An idea or feeling, so strange, extraordinary hovers over my mind. Sprayed so freshly, so colorfully that I want to grasp it, not letting it go away. Desiring to keep it me forever, that I long to pen it down right away and immortalize it.
I run-round my room in extreme ecstasy. Jump to my room enthusiastically, seated in front of my PC all smiles, try hard to submit my feelings-recollect, catch and pour down each word.
However, one fear remains in my tender heart-that each second may steal away the words from me.
And consequently the words lost, the feelings go dry and the whole idea disappears into thin air- the feelings so strong, the idea so distinctive and extraordinary leaves me unsowed in my heart and PC.

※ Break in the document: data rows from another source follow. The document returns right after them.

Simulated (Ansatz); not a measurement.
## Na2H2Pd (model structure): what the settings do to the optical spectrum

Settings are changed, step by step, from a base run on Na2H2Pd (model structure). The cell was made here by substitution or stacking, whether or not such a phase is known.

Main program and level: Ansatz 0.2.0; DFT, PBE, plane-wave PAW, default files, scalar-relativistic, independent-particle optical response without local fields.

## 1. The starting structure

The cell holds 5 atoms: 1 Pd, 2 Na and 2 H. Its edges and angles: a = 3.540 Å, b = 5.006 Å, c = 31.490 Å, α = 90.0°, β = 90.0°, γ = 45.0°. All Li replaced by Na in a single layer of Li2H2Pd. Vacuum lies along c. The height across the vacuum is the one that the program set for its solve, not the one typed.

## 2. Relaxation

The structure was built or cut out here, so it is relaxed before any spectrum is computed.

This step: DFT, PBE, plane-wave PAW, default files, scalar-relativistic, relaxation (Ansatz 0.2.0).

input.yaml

Frustrated, I turn around, kick the furniture and punch on the walls. A bottle of arra in my bedroom's corner remains so inviting. I take a sip, then two and a whole bottle-drink it as if for my lost-love.
Drunk ruthlessly with local arra and undeniably in utmost exasperation, again I try my nerve to recollect those words, reframe it in my mind and try submitting in my PC. The arra; however, disappointingly ate up the few words lingering in my head.
Depression ensnared me so badly and I panicked helplessly. No come back of the lost idea, it left me forever.
I cried in remorse. I couldn’t grasp and own the most remarkable idea or a feeling. I just let it go away.
A week or two later, I will be reading my friends’ blogs. Suddenly I come across my idea posted: written exactly how I had felt a week ago. He expresses the feelings in best words that I had just dreamed.
And how I envy the writer, though?
I tried to gain back the article, snatch it from the writer and own it. But I am helpless again as it was already owned by another person.
More and dangerous depression engulfed me; this time with enraged jealousy and inferiority.
Shall I take another bottle of arra?